The Pursuit of Happyness Review
by Steve Rhodes (Steve DOT Rhodes AT InternetReviews DOT com)December 14th, 2006
THE PURSUIT OF HAPPYNESS
A film review by Steve Rhodes
Copyright 2006 Steve Rhodes
RATING (0 TO ****): **
Sad, sappy and rarely believable, THE PURSUIT OF HAPPYNESS is a tedious tearjerker that emphasizes its claim to have been "inspired by a true story." It is just the sort of film that makes viewers angry for having been manipulated so much and so often. Do we really think that a pedestrian who gets hit by a car so hard that he broke the windshield would literally run back into his work as an unpaid intern? And do we really believe that there are people stupid enough to ask a hippie stranger to hold a valuable piece of property, yet bright enough to rise from rags to riches?
Director Gabriele Muccino (RICORDATI DI ME), working from a cliché-ridden script by Steve Conrad (THE WEATHER MAN), has trouble constructing a single frame that doesn't seem designed solely to open up our tear ducts. Still, crying would have one use. It would keep you from having to suffer through Phedon Papamichael's dull, grainy and downright ugly cinematography.
This story about a down-on-his-luck salesman who lives in a homeless shelter stars Will Smith as Chris Gardner. A single dad, Chris lives with his decidedly cute son named Christopher (Jaden Christopher Syre Smith, Will Smith's son). Early in the story, Chris's wife (Thandie Newton) leaves him, since she has lost all faith in him to ever make it.

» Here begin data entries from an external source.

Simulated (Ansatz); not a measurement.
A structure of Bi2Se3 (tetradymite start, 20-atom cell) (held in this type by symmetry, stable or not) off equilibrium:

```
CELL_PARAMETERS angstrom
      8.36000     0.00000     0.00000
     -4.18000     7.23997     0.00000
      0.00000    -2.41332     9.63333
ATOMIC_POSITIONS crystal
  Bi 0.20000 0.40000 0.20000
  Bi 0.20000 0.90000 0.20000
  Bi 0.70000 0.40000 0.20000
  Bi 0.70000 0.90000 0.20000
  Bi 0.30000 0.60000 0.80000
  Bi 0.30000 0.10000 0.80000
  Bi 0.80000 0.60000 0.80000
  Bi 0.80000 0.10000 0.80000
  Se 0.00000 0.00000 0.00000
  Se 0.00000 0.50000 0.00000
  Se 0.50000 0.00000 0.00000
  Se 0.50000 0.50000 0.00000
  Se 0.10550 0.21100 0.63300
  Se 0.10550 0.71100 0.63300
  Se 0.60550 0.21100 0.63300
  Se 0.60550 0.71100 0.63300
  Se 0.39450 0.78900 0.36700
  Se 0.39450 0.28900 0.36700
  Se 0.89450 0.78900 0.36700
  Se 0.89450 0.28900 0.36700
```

As he tries to make a living selling bone density scanners, which look like portable sewing machines, Chris realizes that buying a room full of them from the manufacturer was one of his more foolish acts. The devices are almost unsaleable.
One day, Chris sees his future. It is as a rich stock broker. But to become one, he has to work in a long and completely unpaid intern program for Dean Witter. Although he makes money for the company, they don't pay him. And, at the end of the cut-throat program, only one person is offered a position, a real one with an actual salary.
Along the way to success, Chris is thrown in jail for unpaid parking tickets. Once released the next morning, he runs to his interview. Shirtless, smelly, sweaty and covered in paint -- he was painting his apartment when the cops arrived to arrest him -- Chris still gets offered a position in the highly competitive program. If you can believe this scene, you can believe absolutely anything. Personally, I was ready to puke.
Of course, the melodrama ends with lots of text on the screen to tell us how the real life Chris Gardner went on to become an entrepreneur and a multimillionaire. His story might be inspirational. This movie, however, has just opposite effect.
(Finally, the title is intentionally misspelled by the filmmakers, which is one of the many all too-cute parts of the production.)
THE PURSUIT OF HAPPYNESS runs 1:59. It is rated PG-13 for "some language" and would be acceptable for kids around 9 and up.
The film opens nationwide in the United States on Friday, December 15, 2006. In the Silicon Valley, it will be showing at the AMC theaters, the Century theaters and the Camera Cinemas.